Ole Gunnar Solskjaer has five games left in the Premier League season to prove conclusively that the club's hierarchy did not act too hastily in making him Jose Mourinho's permanent successor last month.
After a spectacular start as caretaker manager of the club, in which he won his first eight games and lost just one of his opening 17 matches in charge, United have since suffered a precipitous drop in form.
Five defeats have come in United's last seven games, a run which has seen them exit the FA Cup and Champions League and left a top-four finish in serious doubt.
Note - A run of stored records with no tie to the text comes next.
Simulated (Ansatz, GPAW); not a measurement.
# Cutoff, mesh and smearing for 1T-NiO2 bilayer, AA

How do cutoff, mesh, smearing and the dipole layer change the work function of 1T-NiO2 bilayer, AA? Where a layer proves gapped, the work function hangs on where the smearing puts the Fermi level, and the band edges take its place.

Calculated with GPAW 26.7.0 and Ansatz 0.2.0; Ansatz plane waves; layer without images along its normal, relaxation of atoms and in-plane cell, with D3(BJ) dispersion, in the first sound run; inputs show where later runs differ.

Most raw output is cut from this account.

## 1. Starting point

Since former United striker Solskjaer was appointed to the position on a permanent basis in late March, the Reds have won two of five games, unconvincing 2-1 home victories against Watford and West Ham, and now face a potentially pivotal week in the league campaign.
"When we came in, on the 19th of December and where we're at now, I think anyone would have taken that now we've got five games to see if we can finish it off," said Solskjaer.
United's season ends with a visit to already-relegated Huddersfield and a home game against Cardiff - both of whom may have nothing to play for by the time the season reaches May.
But Sunday sees United visit Everton, conquerors of Chelsea and Arsenal in their last two home games, at the start of a week in which they also host title contenders City in the Manchester derby and then welcome Chelsea to Old Trafford at the weekend.
Those three games look likely to determine whether United will cement one of the two Champions League places for which they are competing, along with Chelsea, Arsenal and Tottenham Hotspur.
All three London clubs also have one eye on European semi-finals - with Spurs having reached the last four of the Champions League in spectacular fashion against City in midweek and Arsenal and Chelsea both advancing in the Europa League.
United, meanwhile, were emphatically knocked out of the Champions League quarter-finals at Barcelona, although Solskjaer does not believe his team have any added advantage by being able to concentrate solely on the league.
"I think it will give them (United's rivals) a boost playing those games, that's what you want as a player," he said. "We'd have loved to have a semi-final to play in but not the case.
"These three games are our short-term focus and we shouldn't think about anything other than having a great week ahead of us."
While United have stuttered in recent weeks, the fate of Mauricio Pochettino, the manager who was widely tipped to be United's number one choice following Mourinho's dismissal in December, could not have provided a greater contrast.
Although Tottenham's league form has been inconsistent, Pochettino won wide praise for leading Spurs into their first ever Champions League semi-final in the away goals triumph at Manchester City.
That, naturally, led to debate as to whether United had been too quick in appointing Solskjaer, whose players certainly appear to have been less focused since his elevation was confirmed last month.
"I don't think so, no," said Solskjaer when asked if his permanent appointment had brought about a negative effect on players' performances.
"That's football, margins. We've said we've lost two league games, Wolverhampton and Arsenal, those games we shouldn't have talked about losing.
"We won games we maybe didn't deserve, it evens itself out but players know what's going to happen. We know what I expect, as a club what we want to do. That's football," he insisted.
Solskjaer has a clean bill of health ahead of the Everton game, with midfielder Ander Herrera back in full training, while forward Alexis Sanchez, such a disappointment due to injury and loss of form, could be in line for his first start since the opening weekend of March.